I meet with Grant, the badged tour operator, to secure an unorthodox exception to the 24-hour notice rule for the tour, and we quickly take to each other and talk about my adventure. I guess I don’t fit the oilfield risky person profile because he invites me to come back at five for the tour. Sweet.

At twenty to five, I join Jim and Mary, my co-non-terrorist-tourists, in the hotel’s tour room. They’re in Alaska after having sold a business in the Southwest US to finish a tour they started together some 38 years ago. Leaving friends and family behind, they drove from the US to Tierra Del Fuego and then caught a ride to Cape Town, South Africa to drive all the way to Europe. They say that this trip to Deadhorse will seal the deal on what they started in the 70s.

I don’t say it, but I hope Alaska is not the end of the road for Jim and Mary. What they have together is very unique and special. It takes devotion and love stronger than crazy glue to be around a spouse 24 hours a day, years at a time, and while traveling the world. So, don’t let Alaska be the end of your journey. After all, can’t we see Russia from here?

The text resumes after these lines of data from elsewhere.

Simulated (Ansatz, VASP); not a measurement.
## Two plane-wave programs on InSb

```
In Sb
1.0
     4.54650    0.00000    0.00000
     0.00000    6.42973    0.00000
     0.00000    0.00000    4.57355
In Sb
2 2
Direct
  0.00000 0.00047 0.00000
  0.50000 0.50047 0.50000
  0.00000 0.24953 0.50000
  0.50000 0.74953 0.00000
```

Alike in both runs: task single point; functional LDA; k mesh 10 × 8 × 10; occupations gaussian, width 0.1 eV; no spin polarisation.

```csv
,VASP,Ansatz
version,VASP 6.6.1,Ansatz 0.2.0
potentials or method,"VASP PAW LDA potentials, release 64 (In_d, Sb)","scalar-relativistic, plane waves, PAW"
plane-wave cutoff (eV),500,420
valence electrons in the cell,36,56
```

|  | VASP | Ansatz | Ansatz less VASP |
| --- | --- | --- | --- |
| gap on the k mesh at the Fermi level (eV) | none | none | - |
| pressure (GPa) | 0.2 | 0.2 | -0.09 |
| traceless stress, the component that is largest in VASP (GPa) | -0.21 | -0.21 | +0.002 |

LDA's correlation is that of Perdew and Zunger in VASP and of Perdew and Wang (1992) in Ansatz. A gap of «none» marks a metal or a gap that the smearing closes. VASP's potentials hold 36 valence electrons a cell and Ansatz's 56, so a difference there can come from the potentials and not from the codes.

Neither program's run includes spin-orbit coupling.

Mary tells us to hush our talking so we can listen to Grant’s narrative of the Greater Prudhoe Bay Area. I listen and take pictures.

The best part of the tour is our visit to the Arctic Ocean. Grant parks the bus and sends us on our own to walk the gravel jetty into the water. Joking to Jim and Mary that this is the closest thing to a shower I’ve had in four days, we take turns wading into the water and swapping cameras. On the ride back to the hotel, Grant’s narrative is over and we talk up a storm about traveling and trade contact info.

It’s feeding time back at the hotel cafeteria. I noticed two BMW motorbikes in the lot and am looking for the tired and dirty blokes who rode them so we can chat. I see a helmet, smile, and introduce myself. While stuffing pizza, lasagna, salad, veggies, and desert down my throat, I learn about Ben and Matty and why they chose to ride two beat up BMW road touring bikes to Deadhorse on street tires. Moreover, I learn why and how they plan to ride them all the way to Argentina.

We trade stories and backgrounds, and I get my first real fellow vagabond rider bonding moment that I think I was looking for in the phantom GS rider yesterday. Where JD left me feeling like the Dalton was just another ride around the world for him, Ben and Matty epitomize what adventure touring is all about. It’s a penny pinching, tent camping, never ending endeavor to keep one’s mind open, bike running, and resilience to the elements high.

Leaving Deadhorse is a new experience for me in more ways than one. Most significant is the realization that I’m staring at a road before me with endless possibilities. This truly is the start of a road and not an end. Where I go from here is unknown and unplanned. The thought of a blank map frightens me. I’ve always worked to an end with a very defined beginning and articulate middle. This has always afforded me a path of least resistance and the fewest number of unexpected bumps. I don’t have that now, and I hope it will make the journey an adventure.

Tonight, I do know of a destination. We ride out of town together in search of cheaper accommodations than the $190 a night being offered by the hotel. Ben and Matty stop to camp just outside of town and will return for the early morning oilfield tour, but I start my ride south with another sunset in the sky and Chena Hot Springs in my sights.